[EM] VoteFair Ranking software version 6.0 in C++ with MIT license

Fri Jan 10 03:30:47 PST 2020

On 06/01/2020 06.19, VoteFair wrote:
> On 1/5/2020 5:48 AM, Kristofer Munsterhjelm wrote:
>> Do you agree with my point about the use of the term "mathematically
>> equivalent"? If the method appears to be equivalent, that might give the
>> impression that you don't need to care about cycles at all.
> 
> VoteFair popularity ranking IS mathematically equivalent to the
> Condorcet-Kemeny method. The difference is that John Kemeny described
> the version that counts disapprovals (and finds the smallest sequence
> score), whereas VoteFair popularity ranking counts approvals (and finds
> the largest sequence score).
> 
> The VoteFair Ranking software does calculate the full version (of
> VoteFair popularity ranking) to the extent that the
> "global_check_all_scores_choice_limit" value is as large as desired.
> 
> I choose to leave that value at 6, even though it could be set to 20 or
> higher with no execution errors.  Of course in that case it would be
> helpful to insert code that checks for time delays and shows progress in
> case a Condorcet cycle is slowing it down.

What you seem to be saying is that the objective function (what you're
trying to optimize), when taking into account the direction of the
optimization, is the same, so the problem is mathematically equivalent.

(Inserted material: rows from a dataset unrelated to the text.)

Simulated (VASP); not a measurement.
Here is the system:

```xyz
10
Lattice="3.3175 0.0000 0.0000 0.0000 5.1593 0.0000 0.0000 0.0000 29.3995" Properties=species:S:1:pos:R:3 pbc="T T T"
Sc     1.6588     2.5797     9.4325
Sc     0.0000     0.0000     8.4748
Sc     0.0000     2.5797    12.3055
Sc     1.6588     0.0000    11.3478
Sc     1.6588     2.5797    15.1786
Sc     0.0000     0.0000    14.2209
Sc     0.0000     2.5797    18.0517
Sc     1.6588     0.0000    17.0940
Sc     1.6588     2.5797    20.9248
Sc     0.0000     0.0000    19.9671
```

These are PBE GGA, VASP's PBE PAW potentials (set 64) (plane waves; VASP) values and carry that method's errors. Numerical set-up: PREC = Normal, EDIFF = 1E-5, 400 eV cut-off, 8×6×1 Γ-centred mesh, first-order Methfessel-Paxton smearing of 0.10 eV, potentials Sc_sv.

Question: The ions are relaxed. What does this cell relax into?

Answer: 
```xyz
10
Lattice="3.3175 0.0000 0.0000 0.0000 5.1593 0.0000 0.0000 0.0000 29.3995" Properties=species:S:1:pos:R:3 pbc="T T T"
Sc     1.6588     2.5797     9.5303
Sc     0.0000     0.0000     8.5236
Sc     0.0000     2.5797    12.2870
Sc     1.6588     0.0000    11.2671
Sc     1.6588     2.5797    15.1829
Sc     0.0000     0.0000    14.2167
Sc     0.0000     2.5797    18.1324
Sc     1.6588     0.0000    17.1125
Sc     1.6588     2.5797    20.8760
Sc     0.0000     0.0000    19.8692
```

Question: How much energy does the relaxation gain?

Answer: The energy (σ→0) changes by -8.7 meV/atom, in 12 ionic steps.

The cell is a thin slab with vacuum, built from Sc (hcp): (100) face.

That's right. But that doesn't suffice to make the *solution function*
mathematically equivalent. If it did, then likewise any approximation to
e.g. Traveling Salesman would be mathematically equivalent with solving
Traveling Salesman itself, just because it counted the total distance
the salesman has to travel the same way.

VoteFair may *approximate* Kemeny, and it may use an equivalent scoring
function, but for any value of the constant, there exist an infinite
number of inputs for which the outputs will disagree.

Note that this isn't about "likely to disagree". Mathematically, if
there's a single difference between two functions' mapping, then the
functions are different. This holds regardless of the implementation
(because a mathematical mapping is agnostic to how it's implemented).
E.g. both Insertion and Merge sort implement the mapping from unsorted
lists to stably sorted ones, but the algorithms themselves are very
different.

> I'm not sure what you mean by:
>> ... that might give the
>> impression that you don't need to care about cycles at all.
> 
> Neither the method nor the software implies that cycles are of no
> importance.

Someone who reads "mathematically equivalent" as "proven to give the
same results" will think that there are no inputs for which the outputs
differ. Thus he may think that there's no need to be on the lookout for
strange behavior under certain conditions.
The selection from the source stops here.